IN THE HIGH COURT OF FIJI
At Suva
Appellate Jurisdiction


CIVIL APPEAL NO. 0009 OF 1995


Between:


THE COMMISSIONER OF INLAND REVENUE
Appellant


- and -


DONALD HENRY BULL
Respondent


---------------------


CIVIL APPEAL NO. 0010 OF 1995


Between:


THE COMMISSIONER OF INLAND REVENUE
Appellant


- and -


WILLIAM JOHN BULL
Respondent


Mr. I. Blakeley for the Commissioner of Inland Revenue
Mr. G. Keil for the Respondents


JUDGMENT


This is an appeal by the Commissioner of Inland Revenue (the 'CIR') against a decision of the Court of Review delivered on the 28th of April 1995 in which the Court upheld an appeal by the taxpayers against assessments of the CIR requiring each of the taxpayers to pay income tax in respect of interest income for the years 1987 to 1990, derived by each of the taxpayers from funds invested in Australia and in respect of which Australian Withholding Tax of 10% had already been deducted at source.

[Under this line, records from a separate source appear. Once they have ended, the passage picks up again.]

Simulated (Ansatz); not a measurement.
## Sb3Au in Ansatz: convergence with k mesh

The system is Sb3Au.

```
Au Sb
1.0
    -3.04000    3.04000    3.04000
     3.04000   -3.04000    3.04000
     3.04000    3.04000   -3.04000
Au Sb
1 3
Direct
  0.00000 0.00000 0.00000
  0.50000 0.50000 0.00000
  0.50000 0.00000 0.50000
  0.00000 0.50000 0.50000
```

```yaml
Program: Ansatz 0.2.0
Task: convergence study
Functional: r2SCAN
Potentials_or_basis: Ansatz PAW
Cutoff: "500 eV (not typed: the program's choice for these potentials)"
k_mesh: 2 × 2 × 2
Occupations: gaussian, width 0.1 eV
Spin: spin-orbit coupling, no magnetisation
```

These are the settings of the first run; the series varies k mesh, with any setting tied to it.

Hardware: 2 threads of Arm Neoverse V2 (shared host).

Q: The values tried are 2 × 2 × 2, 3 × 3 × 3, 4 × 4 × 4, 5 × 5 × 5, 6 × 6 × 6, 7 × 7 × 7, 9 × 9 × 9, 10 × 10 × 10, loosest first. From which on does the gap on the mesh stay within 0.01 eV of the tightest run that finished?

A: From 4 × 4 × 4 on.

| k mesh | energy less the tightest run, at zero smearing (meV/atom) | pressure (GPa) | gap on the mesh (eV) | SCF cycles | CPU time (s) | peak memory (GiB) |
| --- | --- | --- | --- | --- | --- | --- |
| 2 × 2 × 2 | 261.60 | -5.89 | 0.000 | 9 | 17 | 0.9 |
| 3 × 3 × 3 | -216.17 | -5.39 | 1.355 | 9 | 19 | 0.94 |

The appeals to the Court of Review although separately numbered were dealt with in a single decision of the Court. The nature and source of the income in each appeal was identical and the CIR's assessments were based on the same section of the Income Tax Act (Cap. 201). It is therefore convenient to adopt a similar approach to the CIR's two (2) appeals and render a single judgment.


In the appeal before the Court of Review a Statement of Agreed Facts was filed in respect of each appeal and save for the calculation of the interest income earned in Australia and the tax paid thereon, was identical in all other respects. For the purposes of this appeal I gratefully adopt the convenient summary of the Court of Review where he states at p.37 of the record:


"The agreed facts are that each of the Appellants earned income in Australia at a time where there was not a Double Taxation Agreement in force between Australia and Fiji.


Withholding tax was charged and deducted in Australia on the whole of each income.


The Commissioner does not dispute that this was 'income chargeable with income tax' within the meaning of those words in S. 102(b) of the Act."


The Court of Review then summarises the relative position taken by the CIR as follows:


"The Commissioner assessed each of the appellants on that amount of the same Australian income as remained after the tax imposed on it in Australia had been deducted on the grounds, that the words 'to the extent that' in S.102(b) were meant to include no more than the amount paid in tax."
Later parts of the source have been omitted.